So, Kayla joined classes to “restart” her education because, “At that time, something happened that scared me,” she said, “My oldest daughter, Mia, started kindergarten, and I was told that she had ADHD and a learning disability. I knew I needed to help my daughter. I knew I wanted her to have a good education. I did not want her to be teased or feel alone at school as I did. I wanted her to finish school, go to college, and feel proud of herself and be successful. I know now the word for all of this is ‘advocate,’ but it took this program to show me what the word means.”
Kayla didn’t know how important it was to read to her children. She shared, “When Mia was little, I rarely read to her. I was not read to as a child and it never occurred to me that it was important.”
“I knew I needed to help my daughter. I knew I wanted her to have a good education. I did not want her to be teased or feel alone at school as I did. I wanted her to finish school, go to college, and feel proud of herself and be successful. I know now the word for all of this is ‘advocate,’ but it took this program to show me what the word means.
At first, reading to her daughters was difficult because her reading level was very low. Kayla said, “I would mess up the words or say the wrong thing. I couldn’t even pronounce some of the words in the children’s books.” But after three years of classes, she was able to read at a high school level and enjoy reading.
Kayla’s daughter Mia struggled with reading at school, too, and Kayla said, “I did not always understand what the school was talking about or what Mia needed. As my reading and conversation skills developed, I started to participate in the decision making process. Now, I am a part of her educational plan, I am her advocate, and I will not let her be left behind in school.”
Kayla’s other daughter, Ava, was a part of the family literacy program since she was four months old. Kayla said, “Because she has been a part of the family literacy program, she has always had books in her life, and it has made a big difference. At age two, she is confident, outgoing, and a very determined little girl.”

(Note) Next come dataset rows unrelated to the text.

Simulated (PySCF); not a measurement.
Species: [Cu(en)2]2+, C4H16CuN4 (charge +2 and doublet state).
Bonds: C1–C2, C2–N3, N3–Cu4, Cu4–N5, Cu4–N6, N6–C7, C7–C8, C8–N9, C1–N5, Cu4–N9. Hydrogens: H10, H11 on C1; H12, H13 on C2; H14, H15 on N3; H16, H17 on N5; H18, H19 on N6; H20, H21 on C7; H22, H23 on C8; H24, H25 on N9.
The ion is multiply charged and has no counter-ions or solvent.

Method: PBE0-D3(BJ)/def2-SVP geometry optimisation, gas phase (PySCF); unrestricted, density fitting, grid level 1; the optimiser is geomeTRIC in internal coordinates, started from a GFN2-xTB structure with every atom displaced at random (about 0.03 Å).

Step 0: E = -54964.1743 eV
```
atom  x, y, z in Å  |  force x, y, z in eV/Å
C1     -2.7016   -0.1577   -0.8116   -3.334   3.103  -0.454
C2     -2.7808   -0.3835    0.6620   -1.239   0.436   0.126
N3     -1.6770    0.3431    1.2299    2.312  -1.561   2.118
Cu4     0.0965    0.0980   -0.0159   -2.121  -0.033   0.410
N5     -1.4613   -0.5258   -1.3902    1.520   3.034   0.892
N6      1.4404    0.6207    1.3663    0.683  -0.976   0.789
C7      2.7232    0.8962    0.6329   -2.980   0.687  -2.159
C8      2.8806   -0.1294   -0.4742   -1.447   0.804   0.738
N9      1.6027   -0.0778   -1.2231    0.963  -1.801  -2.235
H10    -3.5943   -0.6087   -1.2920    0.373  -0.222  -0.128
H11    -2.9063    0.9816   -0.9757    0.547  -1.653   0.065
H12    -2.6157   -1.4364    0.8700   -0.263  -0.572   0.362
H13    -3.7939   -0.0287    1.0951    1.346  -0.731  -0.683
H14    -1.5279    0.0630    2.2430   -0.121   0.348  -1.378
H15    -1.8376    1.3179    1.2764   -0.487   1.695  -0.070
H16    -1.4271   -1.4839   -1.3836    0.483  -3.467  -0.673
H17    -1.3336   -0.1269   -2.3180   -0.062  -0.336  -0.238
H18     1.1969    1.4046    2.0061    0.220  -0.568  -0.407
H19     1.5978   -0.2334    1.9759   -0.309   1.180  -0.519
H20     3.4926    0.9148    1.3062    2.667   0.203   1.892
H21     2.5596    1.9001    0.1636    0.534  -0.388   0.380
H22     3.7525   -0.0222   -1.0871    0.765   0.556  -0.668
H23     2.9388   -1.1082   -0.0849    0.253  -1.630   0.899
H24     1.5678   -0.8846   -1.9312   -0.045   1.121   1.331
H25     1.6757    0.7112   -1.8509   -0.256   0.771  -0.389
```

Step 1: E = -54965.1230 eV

Thanks to the family literacy program, Kayla’s life changed in many different ways. She met other parents and said, “We know we have the support to teach and care for our children. This part of the program has helped me to solve problems and handle situations in my life about my education and parenting. It has taught me to be the best parent that I can be.”
Kayla says that her role as a student gave her the determination and confidence to succeed. “I am at a place where teachers understand me and care for me. No one gave up on me or teased me. It is a safe place to learn,” she said. “I enjoy coming to school every day; it is something that I want to do. The result of this is that I plan to graduate with my high school diploma in June. I plan to go to college and study Early Childhood Education. I can do this because I was a part of this program, and they will continue to offer me advice when I become a college student!”